Since 2011, sustainability organisation RED Group has been helping customers to deposit soft plastics into REDcycle bins in Coles stores across Australia. Thanks to RED Group and these REDcycle bins, more than 4 million kilograms of soft plastics have been diverted from landfill. Try collecting your soft plastics (that’s plastic you can scrunch) at home, then recycle them at your local Coles supermarket. For more info, go to redcycle.net.au.
Designate a large bag in the freezer for veggie scraps, such as onion peels, herb stems, carrot tops, potato peel, corn cobs, pea pods or parmesan rind. When you have a free Sunday and 4-6 cups of scraps, it’s time to make stock. Place the scraps in a stockpot. Add a few dried bay leaves and 5 black peppercorns, plus enough water to cover. Bring to the boil, then lower the heat and simmer for at least 1 hour. Strain the stock and allow to cool before dividing among containers and freezing. For chicken stock, add 2 chicken carcasses to the vegetable mix and simmer for 3-4 hours.
Worked hard to bake a cake only for it to break after turning it out? Don’t despair – or throw it in the bin! Turn it into irresistible little truffles. Crumble the cake into a bowl (this also works well with leftover bought cake) and add a dash of orange-flavoured liqueur or orange juice. Place in the fridge until firm, then roll into small balls. Roll in desiccated coconut to finish, then enjoy.
Use it or lose it
Billions of kilograms of food goes to waste each year*, a large percentage of which is fresh produce, such as leafy salad greens. If you’ve discovered a bag of almost-past-it spinach in your fridge, don’t bin it – freeze it. Blanch the leaves in a bowl of boiling water for 30 seconds. Refresh in cold water and drain, then pat dry. Freeze in sealable bags and add straight to curries and casseroles, or blend into smoothies and sauces.
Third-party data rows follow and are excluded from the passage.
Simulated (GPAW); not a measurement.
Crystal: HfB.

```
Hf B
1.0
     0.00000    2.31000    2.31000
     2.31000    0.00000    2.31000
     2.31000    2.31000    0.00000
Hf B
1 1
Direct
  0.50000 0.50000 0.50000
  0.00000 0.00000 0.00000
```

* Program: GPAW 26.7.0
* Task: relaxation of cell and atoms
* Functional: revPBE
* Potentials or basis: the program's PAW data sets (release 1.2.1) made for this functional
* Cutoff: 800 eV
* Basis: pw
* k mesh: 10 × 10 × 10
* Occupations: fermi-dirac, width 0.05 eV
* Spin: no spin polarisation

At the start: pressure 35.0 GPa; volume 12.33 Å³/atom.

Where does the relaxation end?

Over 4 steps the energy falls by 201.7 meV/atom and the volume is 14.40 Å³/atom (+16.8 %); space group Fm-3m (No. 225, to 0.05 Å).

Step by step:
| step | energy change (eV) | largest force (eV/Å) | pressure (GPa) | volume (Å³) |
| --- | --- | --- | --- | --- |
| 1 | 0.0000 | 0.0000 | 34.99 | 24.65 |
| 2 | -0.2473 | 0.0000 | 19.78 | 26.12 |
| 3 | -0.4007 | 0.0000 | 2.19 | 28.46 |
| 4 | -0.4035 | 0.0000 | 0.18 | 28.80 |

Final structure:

Spent vanilla pods have more to give – they’re still loaded with vanilla flavour. Harness it in homemade vanilla essence using just 2 ingredients: alcohol and vanilla pods. Vodka is a good option but for a richer essence, try brandy. Allow 6-8 vanilla pods per cup of alcohol. Place the pods and alcohol in a glass jar, seal and shake well. Store jar in a cool, dark place, shaking occasionally, for at least 2 months before using in sweet recipes.
Just because your celery is floppy and your greens are wilting, doesn’t mean it’s time to toss them. To revive limp vegetables such as carrots, broccoli or celery, place them in a dish or glass of cold water for a few minutes. This allows them to absorb lost moisture and crisp up again.
Okay, hear us out. Xenismos is an Ancient Greek word meaning “offering meal”. The best way to prevent wasting food? Offer it! Try starting a group message with friends or neighbours and use it to offer up any excess produce you have. Or, send your guests home after a dinner party with leftover ‘goody’ bags. Every bit that doesn’t end up in landfill helps.
Got Greek-style yoghurt left? Jazz it up with an infused oil. Cook finely chopped shallots, coriander seeds, fennel seeds, garlic and chilli flakes in oil until aromatic. Cool it slightly, then swirl through yoghurt along with lemon juice and a pinch of salt. Slice up any veggies you’ve got in the crisper – carrot, capsicum and celery, for example – and get dipping.
The zest is the most flavoursome part of citrus fruit. It adds that tangy intensity to everything it touches, from cakes and scones to a mouth-watering citrus curd. Before you use your citrus, grate or peel the zest from oranges, lemons and limes (just make sure you remove any white pith). You can use it immediately, or freeze for future use.